Each Voyager carries a message in the form of a 12-inch gold-plated phonograph record. The record, together with a cartridge and needle, is fastened to the side of the spacecraft in a gold-anodized aluminum case that also illustrates how the record is to be played. [P-19728]

THE BRAINS OF THE VOYAGER SPACECRAFT[1]

The Voyager spacecraft had greater independence from Earth-based controllers and greater versatility in carrying out complex sequences of scientific measurements than any of their predecessors. These capabilities resulted from three interconnected onboard computer systems: the AACS (attitude and articulation control subsystem); the FDS (flight data subsystem); and the CCS (computer command system). Operating from “loads” of instructions transmitted earlier from Earth, these computers could issue commands to the spacecraft and the science instruments and react automatically to problems or changes in operating conditions.
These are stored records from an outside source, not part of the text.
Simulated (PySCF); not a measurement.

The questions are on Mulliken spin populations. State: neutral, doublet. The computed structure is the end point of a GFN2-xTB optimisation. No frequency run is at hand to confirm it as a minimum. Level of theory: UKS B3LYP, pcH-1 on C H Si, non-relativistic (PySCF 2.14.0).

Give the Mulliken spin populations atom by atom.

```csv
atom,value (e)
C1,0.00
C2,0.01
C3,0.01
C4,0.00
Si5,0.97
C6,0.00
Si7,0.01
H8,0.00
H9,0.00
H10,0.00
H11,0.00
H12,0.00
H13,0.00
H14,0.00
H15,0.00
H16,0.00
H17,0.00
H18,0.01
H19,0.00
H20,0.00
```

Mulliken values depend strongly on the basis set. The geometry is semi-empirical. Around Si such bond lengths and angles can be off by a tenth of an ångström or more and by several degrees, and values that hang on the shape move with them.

The complex sequence of scientific observations and the associated engineering functions were executed by the spacecraft under the control of an updatable program stored in the CCS by ground command. At appropriate times, the CCS issued commands to the AACS for movement of the scan platform or spacecraft maneuvers; to the FDS for changes in instrument configuration or telemetry rate; or to numerous other subsystems within the spacecraft for specific actions. The two identical (redundant) 4096-word memories within the CCS contained both fixed routines (about 2800 words) and a variable section (about 1290 words) for changing science sequencing functions. A single 1290-word science sequence load could easily generate 300 000 discrete commands, thus providing significantly more sequencing capability than would be possible through ground commands. A 1290-word sequencing load in the CCS controlled both the science and engineering functions of the spacecraft for a period lasting for ¾ day at closest approach and for up to 100 days during cruise.

Each 1290-word program (or load) was built from specific science measurement units called links. Some links were used repeatedly in a looping cyclic (like a computer DO loop) to perform the same observation numerous times; other links that involved special measurement geometry or critical timing occurred only once. About 175 science links were defined for the Voyager 1 Jupiter encounter. It took almost two years to convert the desired science objectives and measurements first into links, then into a minute-by-minute timeline for the 98-day encounter period, and finally into the specific computer instructions that could be loaded into the CCS memory for that portion of the encounter time represented by a particular load. The total Voyager 1 Jupiter encounter period used eighteen sequence memory loads, supplemented by about 1000 ground commands to modify the sequences because of changing conditions or calibration requirements.

For the Voyager 2 encounter, concern about the ailing spacecraft receiver limited the number of loads that could be transmitted, particularly while the spacecraft was deep within the Jovian magnetosphere, where radiation effects caused the receiver frequency to drift unpredictably. However, a careful redesign of the planned sequences permitted the accomplishment of very nearly the original set of observations even with these constraints.

All three approaches were required on the Voyager craft, especially after Pioneer 10 and 11 demonstrated that the radiation at Jupiter was even more intense than had been assumed in early design studies.

The steady streams of engineering and scientific data received on Earth are transmitted from the receiving stations of the Deep Space Network (DSN) to JPL, where the Voyager control functions are centered. There, dozens of technicians check and recheck every subsystem to search for the slightest hint of malfunction. In case of problems, there are thick notebooks of instructions and racks of precoded computer tapes ready to be used to correct any apparent malfunction.

Normally Voyager runs itself. Detailed instructions are programmed into its onboard computers and command systems for dealing with such potential emergencies as a stuck valve in the fuel system, loss of orientation in the star trackers, erratic gyroscope functions, failure of radio communications, or a thousand and one other nightmares. The instructions for operating the scientific instruments are also stored on board, with new blocks of commands sent up once every few days to replace those for tasks already completed. Whether in the calm of cruise mode or the intense excitement of a planetary encounter, the Voyager craft is alone in space, continuously sensing and reacting to its environment, tied by only a tenuous thread of radio communication to the anxious watchers back on Earth.